Preparation is everything, especially if often take part in events such as sportives, audaxes or local bike race.
Making sure your bike is in the best condition is important to allow you to make it through the event safely and have the most enjoyable time - even if you end up losing out on the win in the bunch sprint!
Races are commonplace in the UK and anyone can enter category 3/4 races as long as they have the correct license from British Cycling. Races can be fast and furious so experience of riding in a group is essential, as well as the right kit for the race as many events won't let you enter without a helmet. More recently disc brakes have become a contentious issue, so it's best to check if discs are allowed at the event.
If you don't like to be too competitive or you don't feel like racing is for you then there are hundreds of 'sportives' throughout the country that will allow you to ride on closed roads and with meet cyclists in a more casual environment. Sportives are basically events that have several course options - usually between 20-100 miles - and have a feed station and sometimes bike cleaning facilities. Whilst often timed, Sportives aren't races and there is no prize for finishing first, it is just a useful measure to see how you fared against yourself or others.
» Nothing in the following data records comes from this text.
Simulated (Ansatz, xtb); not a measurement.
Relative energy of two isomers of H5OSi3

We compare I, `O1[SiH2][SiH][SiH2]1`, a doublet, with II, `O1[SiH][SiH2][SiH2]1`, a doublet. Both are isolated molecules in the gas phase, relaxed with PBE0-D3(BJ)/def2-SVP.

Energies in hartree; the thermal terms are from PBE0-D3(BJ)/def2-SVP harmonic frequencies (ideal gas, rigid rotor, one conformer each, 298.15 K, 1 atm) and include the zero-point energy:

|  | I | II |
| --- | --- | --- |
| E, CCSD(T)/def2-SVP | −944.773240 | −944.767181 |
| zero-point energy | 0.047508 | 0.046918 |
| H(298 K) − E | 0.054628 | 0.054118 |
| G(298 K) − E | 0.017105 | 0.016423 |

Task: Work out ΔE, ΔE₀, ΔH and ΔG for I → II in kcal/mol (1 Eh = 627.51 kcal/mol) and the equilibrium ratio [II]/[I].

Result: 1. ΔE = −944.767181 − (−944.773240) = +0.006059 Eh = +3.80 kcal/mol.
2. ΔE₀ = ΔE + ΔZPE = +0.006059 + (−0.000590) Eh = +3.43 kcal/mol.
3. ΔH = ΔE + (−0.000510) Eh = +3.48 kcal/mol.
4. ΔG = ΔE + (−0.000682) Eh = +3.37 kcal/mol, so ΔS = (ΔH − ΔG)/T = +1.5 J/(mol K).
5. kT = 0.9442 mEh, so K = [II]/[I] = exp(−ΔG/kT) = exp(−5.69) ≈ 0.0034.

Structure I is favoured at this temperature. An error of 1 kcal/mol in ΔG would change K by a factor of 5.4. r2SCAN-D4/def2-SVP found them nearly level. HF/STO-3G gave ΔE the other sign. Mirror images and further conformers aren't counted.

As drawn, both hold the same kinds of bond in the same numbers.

Audaxes and endurance events are usually long distance over many hours and are not for the faint of heart. These can be races or sportive type events but are usually geared more towards the serious cyclist rather than the casual ones.
Whatever your event, there are a few simple ways you can ensure your bike is in perfect condition:
A clean bike is a happy bike
You should always keep your bike clean - this is especially true if you compete in races or do other events often. Dirt on the compenents can wear them down and severely reduce their lifespan, also making it more difficult to see signs of wear and tear which could lead to them failing in pressure situations, such as a long, steep climb or a sprint finish.
A clean bike also looks a lot better in those sportive/race pictures that are usually available after the event, and if you are racing you don't want to be known as the rider with the dirty bike.
Feel the pressure
Getting the tyre pressure right is important to get the best from your ride - too soft or hard and you may be in for an uncomfortable ride, especially if you're doing a 10 hour 150 mile Audax. Ideal trye pressure for most road tyres is between 90-110psi, depending on the size of you and the frame.
Remember to take a track pump with you for before the race to top them up and a hand pump out on the road so you can fix any punctures easily - prefereably one with a PSI meter.
Check the checks
Before any event, even before any ride, you should be doing a bike check to ensure that there are no problems that will cause you grief on the road. Make sure your brake pads are sufficient and clean, that you can stop easily using both brakes, that the chain and components aren't cracked or rusty and that the tyres have no sign or weakness or wear in them.
If you ride often, many of these things you will have an intuitive knowledge of just by virtue of being a regular cyclist, but it's betetr to be safe than sorry. This is especialky true if you have travelled for an event and you've had to take apart your bike, or it's been in an aircraft hold.
Getting the right gearing for your event is crucial to whether you spend the day in major trouble on a large climb or cruising along and enjoying the scenary. If you have the option to change the gearing on your bike, take a look at the terrain of the event and decide which would be best suited for your abilities.
If you're racing in a flat criterium, high gears is the way to go to keep up with the fast pace; but if you're taking part in a hill climb event then you'll want something that's easier to spin.
Put on your sunday best
If you have the luxury of owning several variations of compenents like wheels, gearhubs, drivesets etc then you will want to use them for these events. Proper quality cycling compenents, like Shimano Ultegra or our very own Cero AR30 wheels, need to be shown off and experienced to get your money's worth - and where better to use your best gear than in a race, where you might have a competitive advantage, or in a sportive, where it could mean a comfier and easier ride.